The company reported earnings before certain costs such as stock compensation of $2.13 per share, easily beating Wall Street’s consensus estimate of $1.90 per share. Revenue for the period clocked in at $6.71 billion, flat from the year ago period but ahead of the $6.48 billion analyst target. All told, the company’s net profit topped $2.01 billion, up 18% from the $1.71 billion profit it reported a year ago.

Applied Materials’ stock gained more than 12% in the extended trading session on the back of the report, adding to a slight gain made during the regular session.

Chief Executive Gary Dickerson (pictured) said the company has outperformed the wider semiconductor market for five consecutive years. “Our leadership positions at key semiconductor inflections support continued outperformance as customers ramp next-generation chip technologies critical to AI and IoT over the next several years,” he added.

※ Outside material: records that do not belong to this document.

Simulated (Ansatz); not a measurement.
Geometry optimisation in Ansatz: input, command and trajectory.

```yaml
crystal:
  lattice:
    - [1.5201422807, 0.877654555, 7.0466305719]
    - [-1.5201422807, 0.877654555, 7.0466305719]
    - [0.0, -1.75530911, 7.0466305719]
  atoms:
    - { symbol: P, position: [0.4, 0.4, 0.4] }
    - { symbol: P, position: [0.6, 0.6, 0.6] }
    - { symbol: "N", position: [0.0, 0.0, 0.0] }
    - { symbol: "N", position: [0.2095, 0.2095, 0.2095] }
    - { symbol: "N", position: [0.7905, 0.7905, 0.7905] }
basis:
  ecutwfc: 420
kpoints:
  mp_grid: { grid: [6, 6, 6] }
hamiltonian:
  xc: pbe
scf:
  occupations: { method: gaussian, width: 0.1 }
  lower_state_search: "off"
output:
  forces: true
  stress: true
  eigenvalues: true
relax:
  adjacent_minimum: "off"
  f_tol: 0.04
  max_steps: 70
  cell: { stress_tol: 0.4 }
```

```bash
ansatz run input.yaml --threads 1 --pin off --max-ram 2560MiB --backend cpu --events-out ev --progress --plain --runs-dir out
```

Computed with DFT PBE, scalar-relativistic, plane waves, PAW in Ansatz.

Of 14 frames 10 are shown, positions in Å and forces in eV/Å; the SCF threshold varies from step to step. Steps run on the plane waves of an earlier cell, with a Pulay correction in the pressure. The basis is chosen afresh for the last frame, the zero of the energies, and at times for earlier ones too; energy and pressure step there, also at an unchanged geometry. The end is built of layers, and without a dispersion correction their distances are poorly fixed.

The company is a supplier of complex chipmaking equipment that’s used at the facilities of chipmakers such as Intel Corp., Samsung Electronics Co. Ltd. and Taiwan Semiconductor Manufacturing Co. It’s this status that positions the company as a key indicator of future demand in the chipmaking industry.

Its customers generally order machinery from it well in advance of the opening of new chipmaking factories and upgrades to existing lines, which can take more than a year to outfit for production. Both Intel and TSMC are constructing enormous new plants in the U.S. in the expectation that demand for domestic chip production there will increase.

“Overall market dynamics are improving,” Dickerson said on a conference call with analysts. He added that customers’ factories are now operating at close to full capacity.

The semiconductor industry has been boosted by demand for artificial intelligence chips, as well as a slight recovery in the personal computer market, the company added. In addition, there is also a rush to build AI-embedded PCs that are fitted with more powerful chips.

Dickerson added that the company is also seeing more demand for capacity for chips for internet-connected appliances, as well as communications and the automotive industry. It’s an area Applied Materials refers to as ICAPS. Demand for these chips is rising because more devices require connectivity and the computing ability to sense the world around them, the CEO said.

According to Dickerson, the ICAPS market may not continue at its current growth rate, but the market will continue to be fueled by the need for more chips per device. “That market will surprise people,” he said. “There are thousands of chips in an electric vehicle. There are numerous devices on the edge where you’re going to see content growth.”

Like its market peers such as the Dutch chipmaking specialist ASML Holding NV, Applied Materials has been hit by restrictions on what it can and can’t ship to China. The U.S. government has pressured chipmaking equipment manufacturers to stop supply China with the most advanced technology they build, citing national security concerns.

Yet China has a rapidly growing domestic chipmaking industry, which is mostly focused on less advanced semiconductors, and this market has become a source of rapid growth for Applied Materials. The company said revenue from China doubled from a year earlier, accounting for 45% of its total sales.

But there could be trouble ahead for Applied Materials. In November, Reuters reported that the company is the subject of an investigation by the U.S. Justice Department regarding its dealings with China’s biggest semiconductor maker, Semiconductor Manufacturing International Corp.

According to Reuters, it’s alleged that the company shipped a huge volume of equipment to SMIC without the appropriate export licenses it needed to do so legally. The shipments were said to be worth “hundreds of millions of dollars.” The company’s management insisted that the shipments were previously disclosed and that it’s cooperating with the DOJ’s investigation.

Despite that potential threat to its business, Applied Materials is optimistic about its near-term prospects. The company said today it’s looking for fiscal second-quarter revenue of around $6.5 billion at the midpoint of its forecast, which is well ahead of Wall Street’s projection of $5.92 billion in sales.

In addition, the company sees profit per share of between $1.79 and $2.15, above the Street’s call for $1.79 per share.

Applied Materials’ stock has gained 57% in the past 12 months prior to today’s stock jump, compared to a 45% gain in the iShares Semiconductor exchange-traded fund.